Acquisition de contrôle et fin d'année réputée

Imagine you're about to take a big step in the business world: acquiring control of a company. This pivotal moment can transform your business, open up new opportunities, and take your growth to the next level. But before you dive in headfirst, it's important to understand the many tax and strategic implications.

Acquiring control of a company isn't just a financial transaction; it's an event that triggers a series of profound changes in the company's management and operational structure. Whether you're buying shares, merging or reorganizing a holding company, each stage brings its own challenges and legal requirements.

Defining acquisition of control for a better understanding

Acquisition of control occurs when a new person or group of persons acquires more than 50% of the voting shares of a company. This change can occur through the purchase or cancellation of shares, an acquisition, a merger or a liquidation. Once this threshold is crossed, the acquirer assumes control of the target company and makes significant changes to its management and operating structure.

It is important to note that certain related party transactions are not considered to be an acquisition of control under section 256(7) of the Income Tax Act. The relevant control for this definition is legal control, which is the legal ability to direct the affairs of the corporation, not actual control.

Tax consequences of acquiring control

Acquisitions of control have significant tax implications, including deemed year-end, limitations on capital loss and tax credit carryforwards, and the reduction of accumulated capital losses. 

Here are some tax considerations to be aware of when acquiring control. You can also download the checklist suggested by the Ordre des CPA du Québec to better plan transactions involving acquisitions of control.

Deemed year-end

In the event of a change of control, the company must end its fiscal year before its official year-end date, known as a deemed year-end. This situation, also known as a “short tax year” requires the corporation to:

  • File tax returns within six months after the end of the deemed year.
  • Pay taxes due within two or three months of the deemed year-end.

This early year-end can be complex to manage because it must be triggered prior to the date of acquisition and control of the company

Restriction on capital loss carryforwards

Net capital losses resulting from the sale of assets is subject to restrictions following a change in control. 

These losses cannot be carried forward to offset future capital gains realized after the change in control. Therefore, they must be used prior to the change in control to reduce capital gains realized in the same year.

Restrictions on the carryforward of tax credits

Investment tax credits acquired prior to a change in control are also subject to restrictions. 

These credits can only be used for the same or a similar business after the change of control. This limits the ability of the acquirer to take advantage of tax credits accumulated by the target prior to the acquisition.
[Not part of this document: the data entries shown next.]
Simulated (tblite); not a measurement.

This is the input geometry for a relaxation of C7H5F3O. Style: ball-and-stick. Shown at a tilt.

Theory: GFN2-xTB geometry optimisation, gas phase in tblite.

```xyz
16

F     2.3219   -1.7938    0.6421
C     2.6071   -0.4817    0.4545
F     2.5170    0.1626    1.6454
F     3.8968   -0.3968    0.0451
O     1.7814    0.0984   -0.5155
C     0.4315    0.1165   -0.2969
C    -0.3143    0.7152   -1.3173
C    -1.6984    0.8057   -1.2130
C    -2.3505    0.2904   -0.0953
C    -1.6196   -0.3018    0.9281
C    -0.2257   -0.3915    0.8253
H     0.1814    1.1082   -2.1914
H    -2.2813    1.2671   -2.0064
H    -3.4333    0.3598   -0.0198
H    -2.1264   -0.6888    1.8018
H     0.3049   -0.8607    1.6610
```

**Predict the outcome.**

Reduction of accumulated capital losses

Capital losses accumulated prior to the change of control are adjusted. The cost of assets with losses is adjusted to their fair market value, which may reduce the amount of loss carryforwards. This reduction is a prophylactic measure to prevent new entities from improperly utilizing capital losses accumulated by the Company prior to the acquisition.

Implement good post-acquisition management

Post-acquisition management is critical to ensuring a smooth transition and maximizing the benefits of the change of control. 

Here are some key strategies to adopt:

Reorganize the business

Following an acquisition of control, it is often necessary to reorganize the management structure. This includes redefining roles and responsibilities and implementing new operational strategies. 

Effective reorganization can help align the goals of the new entity with those of the target.

Due diligence

Due diligence is essential to assess the financial and tax implications of a change of control. It involves a detailed analysis of financial statements, existing contracts and legal obligations. 

Due diligence helps to identify risks and implement measures to mitigate them.

Internal communication

Clear communication with employees is essential to ensure a smooth transition. Employees need to be informed about the upcoming changes and how they will affect their roles and responsibilities. 

Good communication can help keep employees motivated and productive during the transition period.

Tax optimization

It is important to implement tax strategies to maximize the benefits and minimize the costs associated with a change in control. This can include the judicious use of tax credits, planning for the use of capital losses, and reviewing ownership structures to optimize tax benefits.

Triggering a capital gain

An election can be made to trigger an unrealized capital gain on a capital asset to prevent capital losses from being lost. This strategy can be complex and requires a thorough understanding of the tax implications. 

To do this, the company can establish a deemed PD that is somewhere between the adjusted cost basis (ACB) and the fair market value (FMV). The goal is to find the capital gain necessary to eliminate the PCD and PCN that would otherwise be lost. 

The deemed PD results in a depreciation recovery calculated from the undepreciated capital cost (UCC), which is the lesser of the capital cost and the deemed PD. The new capital cost of the asset is equal to the deemed PD, which increases the ACB. The UCC is equal to the original capital cost plus the taxable capital gain (TCG).

Thoroughly plan the acquisition of control of a company

Acquiring control of a business is a critical step that requires careful planning and rigorous management of the tax and strategic implications. Good post-acquisition management, including corporate reorganization, due diligence, internal communications and tax optimization, is essential to ensure a smooth transition and maximize the benefits of the change of control.

If you are planning to sell your business or purchase an existing business, can assist you with the preparation of your deemed year-end reports. Contact us via our contact form for more information on this topic and we can refer you to trusted partners.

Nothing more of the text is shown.